Last week was a good one for Sen. Carl Levin. The Michigan Democrat's arch-nemesis, Goldman Sachs, agreed to a $550 million settlement with the SEC.

Levin had pilloried Goldman executives at a hearing of his special Senate investigative committee last spring, complaining that the Wall Street bank bet against its clients. Also last week, he saw financial reform legislation pass the Senate, including an amendment he co-sponsored that would rein in conflicts of interests in banks that trade their own money.

I chatted with him Friday. The interview is lightly edited.

What's your reaction to the SEC settlement with Goldman?

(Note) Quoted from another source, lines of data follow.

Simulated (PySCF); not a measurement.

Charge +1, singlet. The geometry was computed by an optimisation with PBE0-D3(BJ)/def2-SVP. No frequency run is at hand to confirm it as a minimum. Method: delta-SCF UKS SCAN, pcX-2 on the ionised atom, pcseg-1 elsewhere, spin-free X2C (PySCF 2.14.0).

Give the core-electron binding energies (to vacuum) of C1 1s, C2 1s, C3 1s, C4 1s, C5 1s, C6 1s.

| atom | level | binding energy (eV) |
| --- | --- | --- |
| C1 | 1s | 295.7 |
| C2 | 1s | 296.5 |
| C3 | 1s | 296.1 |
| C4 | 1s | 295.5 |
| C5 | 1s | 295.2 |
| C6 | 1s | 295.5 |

It effectively acknowledged wrongdoing. They tried to sugarcoat it a little bit, but you can't sugarcoat it. When you acknowledge you made incomplete disclosures and made a mistake, that's the heart of wrongdoing. And usually you don't express regret when you do the right thing. They did express regret, so that pretty clearly reflects that they did something wrong.

A few weeks ago at your hearing, you said you were examining an issue of morality and ethics but not the law. Does the SEC settlement validate your investigation in a court of law?

Clearly it reflects the ethics and morality issues. But it doesn't get to the question of the conflicts of interest, which is why we got that language into Dodd-Frank.

How will your amendments remedy the conflicts you describe?

What we were able to add was language in two places which prohibits conflicts of interest. It'll be case by case as the SEC implements the new language. We make it clear that you can't put together a security, sell it to clients and then bet against that same security.

The SEC settlement orders a host of changes to how Goldman does business. But what it doesn't do, for example, is require Goldman to meet a higher business standard where it will tell a customer if Goldman thinks what a customer is doing is unwise. Is that a disappointment?

I focused on a clear example of a conflict of interest that was not prohibited, currently at least by the law. It ought to be. And that's why we were able to get the conflict language added. And that is what I focused on.

You, your committee and the SEC have been able to scold, criticize and in many ways hold accountable Goldman for their alleged wrongdoing. But nobody's going to jail and it seems maybe nobody will even lose their job as a result of all this. Do you think this it the proper amount of justice?

Whether or not someone goes to jail is going to be up to the Justice Department. Not up to us. We have not commented on criminal wrongdoing here because that's not our domain. So I think it's premature to either conclude that there's not going to be any criminal action here unless the Justice Department has said that. I think it's premature to conclude there won't be.